The National Review reported yesterday that the President is expected to offer a vision of an America returning to space. This is supposed to happen somewhere around the 100th anniversary of manned flight, although it could be politicized into the State of the Union address in January.
Very cool — I’m somewhat surprised to hear that Dubya is pondering a return to Luna, though. That just seems awfully forward-thinking, and that’s a trait I don’t give him much credit for.
As with the Soviets in the late 50s, it appears all we need is a race partner — in this case the Chinese — to challenge our dominance in space, and then we begin looking upward again. It’s a shame that it takes that kind of nudging to get us looking forward again.
However with the death of the Concorde fleet, the grounding — and maybe mothballing — of the shuttle fleet, and continuing cuts in any program in the US that puts a human above 100,000 feet, I continue to feel like the future is dying before our very eyes.
Aside from the philosphical waxing that goes with this sort of thing, there were two bits of trivia of the article, though, that were intriguing.

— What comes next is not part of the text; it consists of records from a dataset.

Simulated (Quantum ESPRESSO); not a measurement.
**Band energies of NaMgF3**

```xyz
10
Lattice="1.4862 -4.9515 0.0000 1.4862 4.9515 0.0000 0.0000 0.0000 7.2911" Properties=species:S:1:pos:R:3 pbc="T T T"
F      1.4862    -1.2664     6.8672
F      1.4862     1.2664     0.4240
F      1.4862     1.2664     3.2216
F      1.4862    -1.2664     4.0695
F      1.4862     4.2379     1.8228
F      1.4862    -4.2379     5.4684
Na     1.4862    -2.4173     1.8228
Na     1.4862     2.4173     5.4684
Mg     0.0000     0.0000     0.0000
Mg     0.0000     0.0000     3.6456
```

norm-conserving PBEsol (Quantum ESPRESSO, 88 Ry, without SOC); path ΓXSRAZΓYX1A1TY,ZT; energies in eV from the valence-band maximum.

The first was that all US astronauts deaths have happened in the same calendar week (from Jan 27 to Feb 1). This leads me to thinking a moratorium on US space launches from about Jan 20 to Feb 10 might be in order…..
The second was that anyone 31 years of age or less has never known a manned lunar landing — they’ve all been born since Apollo 17 left the lunar surface.
Ad astra? Not likely in my lifetime.
Ad luna? It’s happened before, and I’d like to see it again in my lifetime.